Not All Photography Is Equal

One of the things that frustrates me as a professional photographer is the all too common belief that great photography is just a simple matter of pointing the camera and pressing the button and then, maybe, adding some weird, digital filter to the final photo.  Photography is a skill, an art, a passion.  Some have it and some don’t.  There is a difference between taking a photograph and making a photograph.

Ice formation on Parker Brook in Stokes State Forest
©Dawn J. Benko

 

I arrived at this spot on a cold, February morning, somewhere between 8 and 9 o’clock.  I didn’t like the light, so I moved on, wandering up and down the brook all day taking photos.  I would come back to this scene every so often to see if it was ready for it’s closeup.  This photograph was, finally, created around 5pm.  I had about a ten minute window to setup my tripod and camera and find the angle I wanted.
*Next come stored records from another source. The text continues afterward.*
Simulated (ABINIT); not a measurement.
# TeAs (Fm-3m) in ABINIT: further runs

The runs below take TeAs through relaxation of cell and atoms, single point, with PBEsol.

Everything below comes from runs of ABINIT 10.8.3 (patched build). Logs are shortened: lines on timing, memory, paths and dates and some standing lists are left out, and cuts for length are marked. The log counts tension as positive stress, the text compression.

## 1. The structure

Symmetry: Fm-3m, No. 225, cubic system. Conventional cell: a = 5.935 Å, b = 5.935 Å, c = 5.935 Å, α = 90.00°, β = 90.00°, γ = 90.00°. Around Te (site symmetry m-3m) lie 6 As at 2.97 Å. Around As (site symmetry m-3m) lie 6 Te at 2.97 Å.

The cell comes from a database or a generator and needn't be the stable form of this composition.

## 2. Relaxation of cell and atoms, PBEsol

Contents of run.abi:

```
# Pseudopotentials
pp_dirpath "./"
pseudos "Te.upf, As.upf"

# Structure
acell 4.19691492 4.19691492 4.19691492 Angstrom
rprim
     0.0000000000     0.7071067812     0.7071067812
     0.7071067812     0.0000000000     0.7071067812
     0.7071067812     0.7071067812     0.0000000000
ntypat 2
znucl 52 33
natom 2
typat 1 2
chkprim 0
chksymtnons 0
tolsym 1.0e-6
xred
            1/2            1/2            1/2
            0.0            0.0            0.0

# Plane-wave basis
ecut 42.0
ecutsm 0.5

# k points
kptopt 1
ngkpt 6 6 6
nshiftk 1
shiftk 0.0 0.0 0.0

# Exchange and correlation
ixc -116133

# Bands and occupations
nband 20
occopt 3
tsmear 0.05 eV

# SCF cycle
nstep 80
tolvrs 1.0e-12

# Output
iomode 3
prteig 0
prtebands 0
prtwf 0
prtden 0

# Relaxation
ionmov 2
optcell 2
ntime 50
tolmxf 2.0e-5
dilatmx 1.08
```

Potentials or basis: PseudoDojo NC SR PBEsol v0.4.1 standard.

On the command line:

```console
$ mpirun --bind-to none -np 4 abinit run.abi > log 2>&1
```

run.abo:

A northern water snake takes a has a green frog for dinner.
© Dawn J. Benko

 

 

 

 

Similarly, I arrived at this swamp between 8 and 9 am.  This shot was made around 5:30pm.  In reality, it took days, weeks, even months of sitting in the swamp in the hot sun watching, and waiting.  That time was also spent learning.  And once the action began, I had to find ways to get my photos without interfering with the natural process.

I had posted this photo on Facebook, and a friend remarked on what a lucky shot it was.  After I explained what it took to get the shot, another friend remarked, “It’s hard work being that lucky.”

Indeed.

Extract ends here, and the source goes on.